Waclaw Zimpel - clarinet, alto clarinet, harmonium
Pawel Postaremczak - tenor & soprano sax, harmonium
Maciek Cierliński - hurdy-gurdy
Raphael Rogiński - guitar
Ksawery Wojciński - double bass
Paweł Szpura - drums
and special guest Hamid Drake - drums
It's high time to end the holiday break on jazz alchemist blog and "Seven Lines" is perfect album to do that, for many reasons. the most important being this is possibly some of the most beautiful music released in 2013 (and 'tis the season for the list of various kinds). There's a proven recipe to make great records - just release great concerts, when they happen, and "Seven Lines" is a chance, for those few who were lucky to be there, to get back to the fond memories of one evening in October 2012, at Manggha Museum in Krakow, where IT happened. I wrote ecstatic words afterwards, and today I stand by them with even more conviction:
Trance, hypnotic, the music would shine with the rhythmic propulsation provided by the double drums sets behind, with the polyphonic melodies presented by the double front line, with the steady bass groove, with sharp guitar sound and the drones of hurdy gurdy.
There was something absolutely magical about the performance, complete and total experience of sound, rhythm, melody. Omnipresent, the music would take you in wholly, showing you the paradise world of universal love. I honestly lack word to describe the passionate feeling that the music gave me. Hats off especially to Maciej Cierlinski who just added an entire new universe to the band's music (also the craziest solo of the night, if Jimi Hendrix have played hurdy gurdy, that's how it would sound). It was also the first time I've heard them with Raphael Roginski and his unique sound would enhance so fabulously the constant melodious flow.

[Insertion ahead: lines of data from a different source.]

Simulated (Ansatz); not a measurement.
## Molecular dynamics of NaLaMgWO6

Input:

To have listened to this band was like to jump into a river, and just keep floating, keep admiring the constance of change around you, and it felt so safe and natural to meet all this with an openess of mind and heart. In the words of Joe McPhee: "fucking amazing".
There are more stories behind and to this music. There's the story of quartet's meeting with Hamid Drake in Lublin. The concert series in Sklad Butelek through which the quartet met with Maciej Cierlinski and Raphael Roginski, both crucial for the music's sound. There's a story to each of the five pieces that fit onto the cd, which prove further the scope of band's musical inspirations - the compositions refer to Iran, Japan, Tibet and Russia. There could be many more words written about "Seven Lines" but words don't really do any justice to it. This is a music you can can loose yourself in follow it through its many wonders. A precious memory you can share. Joe McPhee nailed the description part, all the rest is just unnecessary detail.